In Jonathan Safran Foer’s celebrated Everything Is Illuminated, the lead character was also named Jonathan Safran Foer—though he was quite distinct from his creator. (For one thing, the author never had a semi-sexual encounter with a Ukrainian dog.) Now there’s a new doppelgänger on the scene, perhaps the strangest yet: the goggle-eyed, slack-faced Jonathan Safran Foer that Elijah Wood plays in the new film adaptation of the book.
Granted, Foer is still a quiet young man who sets out on a quest through Ukraine to uncover the Holocaust legacy of his grandparents. But this Foer is also a marvelously freakish oddball. He wears the same black pallbearer-meets-the-Strokes suit every day, while observing the world through absurd Coke-bottle glasses. Wood says actor Liev Schreiber, who makes his screenwriting and directing debut with Everything, told him to think of Foer as a kind of “Chauncey Gardiner from Being There, who affects the world by not actually doing anything.”
Although Foer’s novel is famous for its magical-realist flourishes—in one chapter, the entire Earth lights up, sparked by people having sex—many such sequences filmed for the movie were then cut. “There were grandiose dream sequences—specifically one about sexual positions—that were brilliantly funny,” says Wood. But in the shortened movie chronology, the ecstatic moments bumped awkwardly into the more tragic elements. “In that context,” Wood says, “those things would have distracted.” Similarly, even Wood’s bizarre getup isn’t played for humor.

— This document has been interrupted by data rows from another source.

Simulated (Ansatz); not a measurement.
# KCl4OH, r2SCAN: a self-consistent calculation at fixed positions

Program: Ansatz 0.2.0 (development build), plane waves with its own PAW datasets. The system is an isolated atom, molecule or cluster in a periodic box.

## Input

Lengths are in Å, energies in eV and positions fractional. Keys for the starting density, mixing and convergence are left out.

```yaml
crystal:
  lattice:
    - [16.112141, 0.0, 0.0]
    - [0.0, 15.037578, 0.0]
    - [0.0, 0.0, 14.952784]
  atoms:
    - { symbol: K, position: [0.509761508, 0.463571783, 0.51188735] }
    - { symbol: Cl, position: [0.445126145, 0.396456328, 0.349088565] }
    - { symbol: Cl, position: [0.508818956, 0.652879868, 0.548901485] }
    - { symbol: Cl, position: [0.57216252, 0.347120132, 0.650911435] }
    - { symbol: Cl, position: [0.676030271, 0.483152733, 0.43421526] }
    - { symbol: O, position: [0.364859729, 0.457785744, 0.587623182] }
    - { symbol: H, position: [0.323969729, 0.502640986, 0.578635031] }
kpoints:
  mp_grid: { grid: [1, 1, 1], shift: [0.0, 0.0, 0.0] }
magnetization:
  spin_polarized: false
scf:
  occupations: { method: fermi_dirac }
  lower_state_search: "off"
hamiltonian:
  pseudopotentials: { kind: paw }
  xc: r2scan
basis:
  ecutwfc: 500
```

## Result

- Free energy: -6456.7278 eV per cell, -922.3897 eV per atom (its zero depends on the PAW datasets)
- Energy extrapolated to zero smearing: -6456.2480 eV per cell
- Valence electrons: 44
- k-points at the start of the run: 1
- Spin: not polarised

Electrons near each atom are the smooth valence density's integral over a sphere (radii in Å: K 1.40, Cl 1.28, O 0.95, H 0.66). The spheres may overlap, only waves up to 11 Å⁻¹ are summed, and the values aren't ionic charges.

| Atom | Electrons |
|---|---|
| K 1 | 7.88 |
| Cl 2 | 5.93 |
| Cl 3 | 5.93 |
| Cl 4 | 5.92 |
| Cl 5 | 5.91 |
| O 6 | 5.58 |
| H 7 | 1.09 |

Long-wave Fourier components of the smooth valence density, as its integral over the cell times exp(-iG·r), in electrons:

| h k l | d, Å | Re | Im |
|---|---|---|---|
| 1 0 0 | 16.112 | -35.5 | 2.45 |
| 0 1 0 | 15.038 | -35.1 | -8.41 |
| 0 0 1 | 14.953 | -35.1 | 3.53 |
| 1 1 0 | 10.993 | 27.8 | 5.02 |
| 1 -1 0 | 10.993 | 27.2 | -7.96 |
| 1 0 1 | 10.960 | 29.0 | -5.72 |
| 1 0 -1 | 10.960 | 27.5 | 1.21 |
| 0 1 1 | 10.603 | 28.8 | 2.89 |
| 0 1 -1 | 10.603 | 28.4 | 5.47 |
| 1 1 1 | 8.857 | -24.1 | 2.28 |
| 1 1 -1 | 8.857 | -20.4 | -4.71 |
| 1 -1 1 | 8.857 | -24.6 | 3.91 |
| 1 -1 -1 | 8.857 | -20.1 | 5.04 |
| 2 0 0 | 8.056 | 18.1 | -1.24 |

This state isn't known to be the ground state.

“Wearing the same suit every day isn’t to make him look strange; it lends a sense of practicality,” says Wood, who is quickly leaving behind his best-known role, as the world’s most famous hobbit, with choice parts in Sin City, Eternal Sunshine of the Spotless Mind, Everything, and this fall’s soccer indie Hooligans. On the other hand, Wood has to admit that “those massive glasses” do look pretty bizarre—with lenses so distorted that he was forced to wear strong contact lenses. “It sets Jonathan apart and gives the sense that behind his eyes, there’s a whole world happening.”